Some posts in the seven-member board are seen as potentially more rewarding than others. Member (staff) Mahesh Kumar, arrested on charges of bribery, was allegedly eyeing the post of member (electrical). The member (staff) is appointed from any of the various cadres in the railway services, while the member (electrical) comes from the Indian Railway Service of Electrical Engineers or the IRS of Signalling Engineers, to which Kumar belongs.
Besides the member (staff), the chairman is from any of the cadres. The other five appointments are from specific cadres (see box).
Eligibility criteria do exist: the candidate should have been a general manager of a zonal railway for at least one year, and should have at least two years of service left.

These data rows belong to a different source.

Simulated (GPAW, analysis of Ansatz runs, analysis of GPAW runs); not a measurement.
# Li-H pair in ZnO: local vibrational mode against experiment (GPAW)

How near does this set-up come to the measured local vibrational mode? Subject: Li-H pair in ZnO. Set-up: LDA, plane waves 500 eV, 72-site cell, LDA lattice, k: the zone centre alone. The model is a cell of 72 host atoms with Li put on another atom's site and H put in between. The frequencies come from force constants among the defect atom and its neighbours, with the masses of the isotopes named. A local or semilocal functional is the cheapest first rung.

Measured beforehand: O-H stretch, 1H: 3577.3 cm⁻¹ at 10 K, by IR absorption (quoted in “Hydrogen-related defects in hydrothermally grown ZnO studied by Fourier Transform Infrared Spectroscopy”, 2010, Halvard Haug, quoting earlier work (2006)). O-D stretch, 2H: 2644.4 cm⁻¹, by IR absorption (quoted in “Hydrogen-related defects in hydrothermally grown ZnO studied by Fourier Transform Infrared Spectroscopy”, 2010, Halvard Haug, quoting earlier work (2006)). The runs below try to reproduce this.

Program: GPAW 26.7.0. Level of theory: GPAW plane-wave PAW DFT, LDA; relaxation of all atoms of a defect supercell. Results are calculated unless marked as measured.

The board, along with the railways minister, proposes a list of four or five to the appointments committee of the cabinet. These are in order of preference or eligibility. The committee vets the proposal and sends it to the Prime Minister's Office for final approval.
A board member enjoys the rank of an ex officio secretary to the Government of India, and the chairman enjoys that of a cabinet secretary.
Each of the six verticals headed by a member handles a separate function. A member has the powers to oversee contract conditions, expenditure, procurement and staff appointment within his or her vertical.
The traffic directorate, manned by Indian Railway Traffic Service officers, a cadre allied to the civil services and headed by the member (traffic), is unique in one respect. It is responsible for core operations in running trains, freight loading and passenger management, yet it does not have a say in the procurement or development of the infrastructure it uses to carry out these functions. The tools it needs are built, procured or maintained by directorates headed by members from the engineering cadres.